By: Cole Cusumano
Photo By: John Harrelson | Nigel Kinrade Photography
AVONDALE, Ariz. — The time has officially come. A race weekend that the sport’s best have had circled on their calendar since the 2020 NASCAR Cup Series schedule was released. Thirty-eight of the world’s best athletes will prepare to do battle in the Valley of the Sun with the goal in mind for Championship Weekend in November – this is Phoenix Raceway.
After 2019 left the NASCAR community and its stars dissatisfied and overall bored at the Arizona-based track, the sport’s competition directors knew something would have to be done to improve the racing for fans and drivers alike. After all, you can’t have a bland event for a state of the art facility that recently underwent a $178 million renovation that needs to be seen to believe.
As a result, the sport’s higher ups began listening to input from the driver’s association and started to implement an assortment of possible strategies to boost the competitive edge and watchability of the 312 Lap contest at the one-mile track.
The first change came in the form of a modification that was put in place in the Fall of last season to improve the racing; more application of the PJ1 traction compound. The previous November, the sticky substance was laid down all around the track. The problem? It was ultimately too high in the corners that it really didn’t play a factor into the event.
After a pair of practice sessions and qualifying, drivers are finding out that the traction compound will indeed play a factor in Sunday’s race.
“If you miss the bottom by a few feet I think your rights are going to be in it,” Ryan Blaney told POPULAR SPEED.
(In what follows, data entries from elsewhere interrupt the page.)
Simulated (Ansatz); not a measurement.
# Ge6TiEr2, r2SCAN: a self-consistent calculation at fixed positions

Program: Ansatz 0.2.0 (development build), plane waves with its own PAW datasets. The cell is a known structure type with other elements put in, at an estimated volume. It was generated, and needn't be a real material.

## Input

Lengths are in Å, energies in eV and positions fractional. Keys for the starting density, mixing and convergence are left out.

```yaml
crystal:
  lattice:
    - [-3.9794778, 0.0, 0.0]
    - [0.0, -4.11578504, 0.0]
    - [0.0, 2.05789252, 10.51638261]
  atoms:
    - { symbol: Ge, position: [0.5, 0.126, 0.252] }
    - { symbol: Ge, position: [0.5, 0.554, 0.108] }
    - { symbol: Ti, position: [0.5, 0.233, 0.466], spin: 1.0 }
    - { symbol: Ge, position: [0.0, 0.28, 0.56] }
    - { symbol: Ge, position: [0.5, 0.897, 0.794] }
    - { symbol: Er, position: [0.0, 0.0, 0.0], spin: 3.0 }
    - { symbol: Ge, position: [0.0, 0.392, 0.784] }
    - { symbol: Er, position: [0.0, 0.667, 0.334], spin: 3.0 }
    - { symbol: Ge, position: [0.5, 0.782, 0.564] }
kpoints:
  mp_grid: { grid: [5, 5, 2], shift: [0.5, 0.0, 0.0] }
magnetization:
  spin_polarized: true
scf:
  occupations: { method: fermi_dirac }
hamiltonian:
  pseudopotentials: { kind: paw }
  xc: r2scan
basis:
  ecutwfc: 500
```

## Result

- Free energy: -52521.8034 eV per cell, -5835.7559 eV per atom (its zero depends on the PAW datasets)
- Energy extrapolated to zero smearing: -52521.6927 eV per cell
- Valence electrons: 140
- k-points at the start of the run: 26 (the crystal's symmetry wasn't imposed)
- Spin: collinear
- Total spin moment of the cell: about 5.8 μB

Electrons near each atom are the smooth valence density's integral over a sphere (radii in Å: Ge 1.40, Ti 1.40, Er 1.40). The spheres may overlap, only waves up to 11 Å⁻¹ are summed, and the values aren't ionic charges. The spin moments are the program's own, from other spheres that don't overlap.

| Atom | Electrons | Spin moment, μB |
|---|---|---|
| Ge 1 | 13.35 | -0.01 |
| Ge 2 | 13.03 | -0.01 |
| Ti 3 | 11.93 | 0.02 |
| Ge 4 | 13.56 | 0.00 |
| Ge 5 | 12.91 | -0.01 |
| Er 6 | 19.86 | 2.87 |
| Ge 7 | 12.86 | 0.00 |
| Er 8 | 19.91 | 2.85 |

“In the Cup race, we always seem to find lines that the other series really don’t. There’s enough experience where people know and trust it. I think it will be a factor, especially with it being slightly lower,” Denny Hamlin added.
The biggest difference maker between this year and the prior is that the compound was moved significantly lower in turns three and four. Looking back at last season, it was virtually non-existent in these corners.
“You know darn well that is going to be a massive change in the grip level of the race track and what that brings to your car,” Clint Bowyer said.
The most notable change that NASCAR revealed in the off season was that he sport’s highest level will now be using a new low downforce short track package. The setup shortened the spoiler significantly, brought in the front splitter overhang and removed the vertical fencing from the radiator pans to aid in reduced downforce.
While many thought this would be a game changer, we’ve seen quite a mixed bag of reactions to how the package handled in practice and qualifying. A majority of the drivers were in favor of the adjustments, saying that the cars drove similar to the 2018 setups.
“It was pretty much impossible to pass, but that is why we made these changes,” Bowyer explained. He also wanted to make it clear that it’s a blessing that a professional sporting league is able to develop these methods to improve competition within less than a year. “We all want this to be a good show. We need this to be a good show. This is an awesome race track and killer fan base and we need to put on a good show for them.”
Another driver in favor was the 2019 breakout driver of the year, Matt DiBenedetto.
“The package is a million times better,” the driver of the No. 21 exclaimed. “You can get closer to people, you’re sliding around more, you have less aero-grip and that puts more emphasis on the tire so we can race closer.”
But for drivers like pole-sitter, Chase Elliott, the new package isn’t a massive change.
“I don’t think that it really changes a lot from the car-side of things, or the setup-side of things, or who’s going to be good,” the two-time Most Popular Driver said. “I think the same crowd is always going to be tough, that’s how it is. I don’t think it matters how big the spoiler is, so hopefully the racing is better for people watching,”
The third and final factor that NASCAR sprung in the drivers was a new tire being used this weekend, and this seems to be the thing that has everyone on edge the most. Goodyear has brought yet another new tire to Phoenix and the sport’s best are noticing a difference in the sidewall. As a result, rubber is being laid down quicker and they are noticing quite a bit of fall off.
“The tire just feels really, really hard,” Bowyer revealed. “That thing is stuck and then the minute it’s not, it’s absolutely broke loose and it’s like you are on ice. It doesn’t have a side wall that is forgiving that lets you lay into the grip of the tire. It is rock hard. The minute it shears, it really shears.”
While the four Goodyear rubbers can prove to be a challenge for the field on Sunday, most of the drivers have responded positively to the changes. They believe the added element of uncertainty will lend itself to great and strategic racing throughout.
“These tires fire off quick – which is good – they have a lot of grip and then they fall off real fast and lose a lot of grip,” DiBenedetto shared. “You can’t just go out there, be mindless driving, and get the car to run the fastest lap,” Ty Dillon chimed in. “Things are coming back into play in taking care of your tires again, being a smart driver with your equipment.”
Between the new Goodyears, low downforce package and the PJ1 traction compound, drivers are going to have their hands full at Phoenix Raceway. From a competitive standpoint, they’re confident that the racing will improve and differ from 2019.
“You are going to see a different thing,” Bowyer said. “You won’t be able to just drive that thing in there three or four-wide comfortably like we could with all that downforce on the restarts. Who knows. Maybe there will be more chaos.”
Only time will tell if these changes that were implemented will affect the racing itself at Phoenix Raceway for the better. But fans can be assured that the drivers will have their hands full and that there is a high emphasis to perform well at the sight on the 2020 Championship track.